I wonder if she knows. I wonder if she remembers. I wonder if she is alright. I wonder if she is scared. I wonder if she is hungry. Lonely. Alone.
If I could tell her one thing, I would tell her that she is loved.
I want to fix it. Her. Take away the pain. Make the confusion in her head stop. Hold her close. Tell her she is safe. No one can hurt her. No one will hurt her.
I want the simpler times back. The ones where I would sneak up into her attic bedroom. Pull out her writing journals or old papers and just revel in what an amazing and talented writer she was. She was always so good at everything. I wanted to be like her. More than having her achievements, though, I wanted her to love me.
She was my big sister. We were never really friends, but I loved her just the same. There was much emotional distance between us long before the physical distance came. I remember my mom telling me that it would get better when we were older. We'd be friends then. And, yet, we weren't.

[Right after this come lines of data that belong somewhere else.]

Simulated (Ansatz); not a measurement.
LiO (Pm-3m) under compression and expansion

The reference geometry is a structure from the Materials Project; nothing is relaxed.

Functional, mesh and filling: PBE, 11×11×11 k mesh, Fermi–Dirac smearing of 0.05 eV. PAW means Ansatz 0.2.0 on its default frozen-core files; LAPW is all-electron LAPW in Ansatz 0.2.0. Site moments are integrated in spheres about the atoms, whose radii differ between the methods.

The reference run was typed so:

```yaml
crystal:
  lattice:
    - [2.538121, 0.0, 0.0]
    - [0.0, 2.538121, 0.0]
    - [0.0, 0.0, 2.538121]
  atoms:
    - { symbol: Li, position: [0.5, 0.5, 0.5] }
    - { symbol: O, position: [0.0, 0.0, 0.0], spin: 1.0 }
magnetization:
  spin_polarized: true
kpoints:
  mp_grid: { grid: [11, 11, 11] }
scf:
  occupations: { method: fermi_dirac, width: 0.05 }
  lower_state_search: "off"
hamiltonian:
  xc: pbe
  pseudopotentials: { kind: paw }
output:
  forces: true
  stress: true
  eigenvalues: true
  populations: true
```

We admired each other from afar. Never really knowing what to say to one another. I envied her life which seemed so easy on the outside. And she felt the same way about mine. Neither of us having the words to tell the other.
And now, I may never get to tell her again just what she means to me. What she's meant to me. All that she is. All that she could still be. All that I want is her to come back to me. To us. To her daughter. My heart aches...please, God, watch over her. Keep her safe. Love her. Comfort her. Hold her in the palm of your hands.